Ned Hill is Professor of Economic Development

Ned Hill

  • Professor, John Glenn College of Public Affairs
  • Professor, City and Regional Planning

Page Hall
1810 College Rd

Edward (Ned) Hill is Professor of Economic Development in The Ohio State University’s John Glenn College of Public Affairs and in the Knowlton School of Architectures’ section on City and Regional Planning.  He is also a member of the College of Engineering’s Ohio Manufacturing Institute. He teaches introduction to public affairs, economic development, and state and local public policy. 

Hill came to OSU after serving as Dean of the Maxine Goodman Levin College of Urban Affairs at Cleveland State University. He was Clevleand State University's first Vice President Economic Development and Professor and Distinguished Scholar of Economic Development.

He was the editor of Economic Development Quarterly and Chair of the Advisory Board of the National Institute of Standards and Technology’s Manufacturing Extension Partnership (MEP) and is currently a member of MAGNET’s Board of Directors. MAGNET is the Ohio MEP’s affiliate in Northeast Ohio. 

Ohio Governors Taft, Strickland, Kasich, and DeWine, as well as former Ohio Speaker of the House of Representatives Batchelder, have appointed Hill to commissions and boards. The Cuyahoga County Mayors and Managers Association recognized Ned’s service to the communities of Northeast Ohio in 2016 with its George V. Voinovich Municipal Service Award. And, the Ohio Manufacturers Association’s Board of Directors presented Ned with its Legacy Award in 2005 and again in 2016 for his work on behalf of Ohio’s manufacturers. Ned’s book, Ohio’s Competitive Advantage, was credited with starting a five-year statewide conversation that resulted in fundamental business tax reform in the state of Ohio. The Cincinnati Enquirer referred to Hill as the “godfather of tax reform” in the summer of 2005. 

His most recent book is Coping with Adversity: Regional Economic Resilience and Public Policy, published by Cornell University Press in 2017. His current research focuses on the impact of digital manufacturing on corporate investment and workforce strategies with his colleagues at the Ohio Manufacturing Institute.

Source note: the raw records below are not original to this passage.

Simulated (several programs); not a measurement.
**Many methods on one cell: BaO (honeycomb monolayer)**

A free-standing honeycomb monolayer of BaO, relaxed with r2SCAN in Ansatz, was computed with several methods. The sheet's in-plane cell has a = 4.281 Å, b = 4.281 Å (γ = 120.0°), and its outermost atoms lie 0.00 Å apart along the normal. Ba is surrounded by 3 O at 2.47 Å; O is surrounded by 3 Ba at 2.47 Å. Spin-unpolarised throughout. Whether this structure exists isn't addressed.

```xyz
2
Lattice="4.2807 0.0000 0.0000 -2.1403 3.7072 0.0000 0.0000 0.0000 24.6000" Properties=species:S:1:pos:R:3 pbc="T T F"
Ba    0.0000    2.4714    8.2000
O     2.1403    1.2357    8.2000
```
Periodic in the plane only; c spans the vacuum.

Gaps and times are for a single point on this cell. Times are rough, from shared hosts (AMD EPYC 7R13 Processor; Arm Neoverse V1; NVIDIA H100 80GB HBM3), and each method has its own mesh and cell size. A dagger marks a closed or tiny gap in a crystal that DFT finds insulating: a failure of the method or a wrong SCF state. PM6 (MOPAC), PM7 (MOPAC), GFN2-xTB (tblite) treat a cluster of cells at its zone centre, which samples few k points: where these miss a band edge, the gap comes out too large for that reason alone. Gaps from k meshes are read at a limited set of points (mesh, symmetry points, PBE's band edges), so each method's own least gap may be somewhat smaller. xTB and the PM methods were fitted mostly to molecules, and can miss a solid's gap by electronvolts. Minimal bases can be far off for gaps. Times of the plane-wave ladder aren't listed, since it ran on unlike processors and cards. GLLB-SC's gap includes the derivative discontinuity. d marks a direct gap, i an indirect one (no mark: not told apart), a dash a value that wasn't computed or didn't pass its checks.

He was a nonresident senior fellow of The Brookings Institution’s Metropolitan Policy Program and of the Institute for Governmental Studies at the University of California at Berkeley.  

Hill is a frequent speaker on community and economic development, workforce issues, and manufacturing modernization. He has been interviewed by the New York Times, Washington Post, Wall Street Journal, C-Span, The Weekly, NPR’s Marketplace, BBC Radio, Inside Climate News, Utility Dive, Energy News, and well as many of Ohio’s daily newspapers and public radio. The interviews have covered his recent research on the attempts to re-regulate electricity generation in Ohio, the economic impact of tariffs, the performance of the manufacturing sector in the U.S. and Ohio, and the attitudes of Ohio’s middle class on foreign affairs and investment with the Carnegie Endowment for International Peace. 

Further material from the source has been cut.